- Video shows the process behind Bill 576
- The Bill was written to help first responders stay as mentally fit as they are physically.
- There are hopes to have it signed into law early in the new year.
(The following is a transcription of the full broadcast story)
First responders across our state could be getting some help if a new bill that comes from right here in Door County gets passed. I'm your Door County neighborhood reporter, Katlyn Holt, with more on the bill and details if it becomes law in the new year.
"We want to make sure that our officers are not only physically healthy but mentally healthy," said Chief Deputy Patrick McCarty.
Door County Sheriff's Office Chief Deputy Patrick McCarty has been working on a bill to help first responders.
"In 2021, we brought some trainers to the Door County Sheriff's Office to train our Peer Support Team and at that point, I learned that there was no privilege protection for Peer Support Communications in Wisconsin," said Chief Deputy McCarty.
That’s when McCarty reached out to First Assembly District Representative Joel Kitchens and Kitchens authored bill 576.
"Our emergency response people, you know, EMTs, police, firefighters: they're exposed to so many traumatic events over the course of their careers, and very often they feel like they can't talk to anybody about it," said State Representative Kitchens.
The bill will require the Department of Justice to implement Peer Support Teams and Critical Incident Stress Management Services teams for law enforcement and emergency services across the state, helping responders remain as mentally healthy as they are physically.
"This allows them to have peer support, where they can talk to people that have been through similar situations and the big part of it is that it provides confidentiality, that they can talk to people and it's not going to be public," said State Representative Kitchens.
Chief Deputy McCarty says it has been a long process but also an educational one.

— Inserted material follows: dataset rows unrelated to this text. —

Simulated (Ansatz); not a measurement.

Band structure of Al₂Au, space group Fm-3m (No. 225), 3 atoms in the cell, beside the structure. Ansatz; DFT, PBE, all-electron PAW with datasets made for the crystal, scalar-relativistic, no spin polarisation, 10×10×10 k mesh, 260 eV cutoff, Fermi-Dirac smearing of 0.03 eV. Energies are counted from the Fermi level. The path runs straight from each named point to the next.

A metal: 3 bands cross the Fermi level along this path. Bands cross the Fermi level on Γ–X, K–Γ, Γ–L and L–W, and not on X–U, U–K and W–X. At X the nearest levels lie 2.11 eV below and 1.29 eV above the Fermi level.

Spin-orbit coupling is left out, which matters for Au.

He and State Representative Kitchens say they're proud to have a part in this bill and hopefully see it put into law to help so many people.
"In October, I testified in the assembly, and it passed in the assembly on a voice vote and then last week, I testified at a Senate committee meeting. So, we're optimistic that it will go in front of the full Senate in in early January and then go to the governor to be signed," said Chief Deputy McCarty.
State Representative Kitchens said he encourages constituents to reach out with their ideas to help the community.